Archives

All posts for the month June, 2015

No, this doesn’t mean that I’m going back to Africa.

Published June 22, 2015 by Sandee

When Africans sold slaves to Europeans, I imagine they didn’t know that it would turn into an evil institution. Slavery existed in Africa as a different institution than when it was introduced to the west. In Africa, slaves owned slaves who could buy themselves out of slavery and travel freely, etc.

Some people (including other blacks) think blacks and Africans come from inferior and barbaric cultures, and that we need to sit the hell down and appreciate what Europeans have done for us. But we didn’t need anything before they got there. And, please, I’m not referring to Egypt, where some of the people don’t even consider themselves black. Egypt has an ancient history that’s compatible to the way that Europeans think about “progress,” so black people here today want to claim that as part of our history, but most African Americans don’t come from there. I think we should find new ways of describing “progress.”

There was this African interviewed for Humans of New York who spoke about the degrading image of Africans covered in flies, begging and holding their hands out, helping to project a negative image. It has become part of the propaganda. But there are scientists, doctors, and engineers in Africa. Unfortunately, in the States, the stereotypical goal for blacks is still to become either a singer, dancer or sports star.

Nowadays, with the environmental issues that we face, and with the problem of fake food, etc., people can really appreciate the simple wisdom of those African proverbs that speak of mother earth. Certain indigenous tribes couldn’t even grasp the idea that anyone “owned” land, because it belonged to everyone. But now since the natural institutions of Africans have disappeared, superficially, it’s easy to blame them for a degraded state of existence, instead of remembering where they had come from, which a lot of us back-to-nature folks are trying to get back to.

And some African leaders have been corrupt — not to condone the behavior, but we’ve all been tainted with the idea of owning a lot of stuff (maybe it’s too late to turn back).

One culture isn’t better than the other. We should respect everyone’s contribution, without the underlying tone of hierarchy. It may be the only way we know how to relate to each other now, but it should change. We should have a different way of relating to the environment, and see simply that nature used Europeans, creating an environment that made it necessary for them them to move outward, to help us move closer together; as opposed to seeing one group as superior to the other.

It wasn’t innate genius in relation to others that propelled Europeans to start the swell of technological “advancement.”Africans and blacks are just as capable of learning and absorbing knowledge that inspires this kind of expertise.

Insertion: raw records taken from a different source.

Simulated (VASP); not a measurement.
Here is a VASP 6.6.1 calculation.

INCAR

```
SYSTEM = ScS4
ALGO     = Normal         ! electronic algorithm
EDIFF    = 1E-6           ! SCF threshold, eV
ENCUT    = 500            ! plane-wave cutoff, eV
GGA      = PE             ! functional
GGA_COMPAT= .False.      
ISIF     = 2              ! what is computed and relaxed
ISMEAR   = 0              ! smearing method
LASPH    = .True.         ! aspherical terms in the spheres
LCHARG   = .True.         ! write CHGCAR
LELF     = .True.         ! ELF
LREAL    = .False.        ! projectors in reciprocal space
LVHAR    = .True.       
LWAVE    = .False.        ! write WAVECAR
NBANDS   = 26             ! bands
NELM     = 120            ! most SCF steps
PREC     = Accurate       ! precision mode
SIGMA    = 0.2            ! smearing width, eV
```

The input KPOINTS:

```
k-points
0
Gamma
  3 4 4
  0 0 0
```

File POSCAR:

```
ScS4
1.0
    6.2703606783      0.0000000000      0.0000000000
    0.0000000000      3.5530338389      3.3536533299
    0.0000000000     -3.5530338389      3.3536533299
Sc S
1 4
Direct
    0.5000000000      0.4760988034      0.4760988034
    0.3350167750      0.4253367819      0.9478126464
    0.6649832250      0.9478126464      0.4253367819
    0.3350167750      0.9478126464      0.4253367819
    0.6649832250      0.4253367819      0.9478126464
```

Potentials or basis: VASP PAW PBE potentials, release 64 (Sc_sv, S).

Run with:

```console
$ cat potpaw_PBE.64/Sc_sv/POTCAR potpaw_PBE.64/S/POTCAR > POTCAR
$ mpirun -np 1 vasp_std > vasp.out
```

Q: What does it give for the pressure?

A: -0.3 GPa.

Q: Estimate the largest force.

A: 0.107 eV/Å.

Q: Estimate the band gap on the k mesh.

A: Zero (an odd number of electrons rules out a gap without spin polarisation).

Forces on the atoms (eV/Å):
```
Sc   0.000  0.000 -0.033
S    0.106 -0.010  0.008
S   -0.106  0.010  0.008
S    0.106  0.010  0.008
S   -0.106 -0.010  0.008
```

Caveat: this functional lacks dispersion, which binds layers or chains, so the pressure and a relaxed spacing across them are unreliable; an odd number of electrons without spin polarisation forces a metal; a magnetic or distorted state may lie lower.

But we all know of the practices that prevent that from happening, beginning with slaves and blacks being prevented from learning to read and going to school at the inception of this nation — this shit still exists today in subtler ways.

When people complain about racism, gun violence, and political corruption, etc., I think about how we just go round and round in circles with the same shit happening. Charleston, Newtown, unarmed black men being murdered — this is not the end. Now that we’ve figured out ways to get more resources to the masses with technology, we need to figure out how to distribute them in healthier ways.

Under the current market system, I don’t think it’s possible, because it requires cutting large percentages of the population out of the competition, and that involves propaganda. Or, maybe we should continue to promote a system that encourages murder, excess and degradation — and the use of anti-depressants to deal with it all. How sophisticated and advanced is a society such as this?